Robin Pikor, assistant director,
U.S. Wealth Management, The Hartford

by Karen Gregory

DTCC's Networking for Standardized Data Reporting (SDR) - a solution developed in 2006 to help mutual fund companies comply with the Securities and Exchange Commission (SEC) Rule 22c-2 under the Investment Company Act of 1940 - is now gaining traction with the insurance industry, which is also subject to requirements under this rule.

Over the past several months, DTCC's Insurance Services business has been working with customers to enhance Networking for SDR to meet their Rule 22c-2 needs.

What is required
Rule 22c-2 is known as the "redemption fee rule. Under this rule, mutual fund companies must be able to request and obtain certain shareholder data for positions held in omnibus accounts from their distribution intermediaries, including insurance companies, by October 16, 2007.

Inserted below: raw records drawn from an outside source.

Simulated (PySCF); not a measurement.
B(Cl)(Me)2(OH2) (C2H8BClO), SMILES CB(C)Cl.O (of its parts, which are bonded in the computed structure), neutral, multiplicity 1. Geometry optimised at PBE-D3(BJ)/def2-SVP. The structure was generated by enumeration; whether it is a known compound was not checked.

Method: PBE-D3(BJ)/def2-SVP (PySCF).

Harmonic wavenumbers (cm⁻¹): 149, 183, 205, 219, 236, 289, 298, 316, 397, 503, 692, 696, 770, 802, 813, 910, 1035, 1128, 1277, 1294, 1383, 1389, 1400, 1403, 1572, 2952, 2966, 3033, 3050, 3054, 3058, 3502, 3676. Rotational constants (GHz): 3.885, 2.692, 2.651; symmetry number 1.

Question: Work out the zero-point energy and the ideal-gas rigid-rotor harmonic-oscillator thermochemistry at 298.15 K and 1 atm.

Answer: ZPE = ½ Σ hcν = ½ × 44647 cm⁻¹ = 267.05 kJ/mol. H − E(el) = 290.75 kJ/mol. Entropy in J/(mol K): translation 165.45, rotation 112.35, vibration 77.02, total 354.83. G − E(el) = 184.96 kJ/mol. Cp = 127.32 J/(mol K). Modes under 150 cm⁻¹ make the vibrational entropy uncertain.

Last year, DTCC moved to help the mutual fund industry comply with this rule by expanding the functionality of its Networking service. Networking, created in 1988, has been used by mutual funds to exchange account-level information, balance their records with the same information, and provide customers with monthly statements that accurately reflect their investment activities.

With the expanded service, fund companies gained access to a new data stream to request and obtain the information relating to Rule 22c-2. Funds can then evaluate this information for patterns of market timing and frequent-trading activity to enforce their market-timing policies, which could result in restricting the account for purchases, and to impose redemption fees, if applicable.

Now DTCC is applying this service's capabilities to the insurance companies that must supply the information to mutual funds.

Insurance industry perspective
Robin Pikor, assistant director, U.S. Wealth Management, at The Hartford, recently talked about the progress being made to enhance Networking for SDR for the insurance industry.

Pikor is a member of the Investment Company Institute/NAVA Variable Annuity SDR work group that was formed to initially look at the viability of using the service and that is now developing with DTCC an application that meets the specialized requirements of insurance carriers and distributors of variable annuity, life insurance and retirement products.

Q: Why is the insurance industry interested in using Networking for SDR?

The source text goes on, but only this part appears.